Identifying Unaligned Utterances
Under some circumstances, forced alignment can fail to produce alignments for some utterances; i.e. the utterance has no phone annotations created, the words are not aligned, and no htk annotation is created. This can happen because of the following factors:
- Not enough data (if you’re using the ‘train-and-align’ approach)
- Poor quality recording, background noises, etc.

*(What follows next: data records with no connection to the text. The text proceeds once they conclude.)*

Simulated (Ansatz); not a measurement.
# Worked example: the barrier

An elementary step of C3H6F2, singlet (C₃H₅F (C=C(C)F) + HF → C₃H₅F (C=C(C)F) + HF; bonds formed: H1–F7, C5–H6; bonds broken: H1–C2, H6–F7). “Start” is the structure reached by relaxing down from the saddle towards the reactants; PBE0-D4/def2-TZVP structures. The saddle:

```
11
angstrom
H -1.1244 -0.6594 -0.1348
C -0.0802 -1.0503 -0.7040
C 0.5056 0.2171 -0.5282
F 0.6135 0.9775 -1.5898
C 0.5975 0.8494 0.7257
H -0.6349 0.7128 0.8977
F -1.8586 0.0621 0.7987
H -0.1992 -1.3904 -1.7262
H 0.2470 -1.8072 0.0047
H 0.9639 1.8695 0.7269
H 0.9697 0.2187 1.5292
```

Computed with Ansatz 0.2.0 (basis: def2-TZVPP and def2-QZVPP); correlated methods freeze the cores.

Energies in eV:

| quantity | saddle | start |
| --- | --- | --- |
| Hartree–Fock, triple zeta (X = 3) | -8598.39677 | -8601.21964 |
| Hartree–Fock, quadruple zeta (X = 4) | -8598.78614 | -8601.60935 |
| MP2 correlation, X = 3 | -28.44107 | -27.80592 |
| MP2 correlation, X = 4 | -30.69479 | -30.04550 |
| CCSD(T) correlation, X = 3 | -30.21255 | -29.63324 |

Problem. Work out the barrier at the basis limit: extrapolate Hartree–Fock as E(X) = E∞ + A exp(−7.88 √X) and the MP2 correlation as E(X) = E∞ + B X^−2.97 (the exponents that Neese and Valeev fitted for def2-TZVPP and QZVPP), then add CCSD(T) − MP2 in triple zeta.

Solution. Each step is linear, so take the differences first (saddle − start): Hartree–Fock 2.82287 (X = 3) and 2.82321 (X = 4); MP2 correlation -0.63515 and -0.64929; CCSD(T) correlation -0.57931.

- Simultaneous speech (ignored by default)
- Inaccurate transcripts
- Inaccurate utterance alignment
- Lack of pause marking in the transcripts
- Mismatched phonology between dictionary and speech
e.g. using a rhotic dictionary to align non-rhotic speech
You can identify the utterances for which alignment has failed using LaBB-CAT’s search and export functionality:
- Click search and select the speaker(s) you aligned.
- The search should be “the first word of each utterance that doesn’t have an htk annotation” - i.e.:
- orthography layer: matches
.+
- utterance layer: tick the left-hand checkbox that anchors the word to the beginning of the utterance
- htk1 layer: doesn’t match
.+
.
- orthography layer: matches
- When the results are listed, click CSV Export
The resulting file has the start and end time of each utterance in the Line and LineEnd columns. If you want to know the total duration of the unaligned utterances, use Excel or R to calculate the difference between LineEnd and Line to get the line duration, and then sum these durations to get the total, which is in seconds.
Footnotes
htk or whatever the phrase tag layer is in the forced alignment configuration↩︎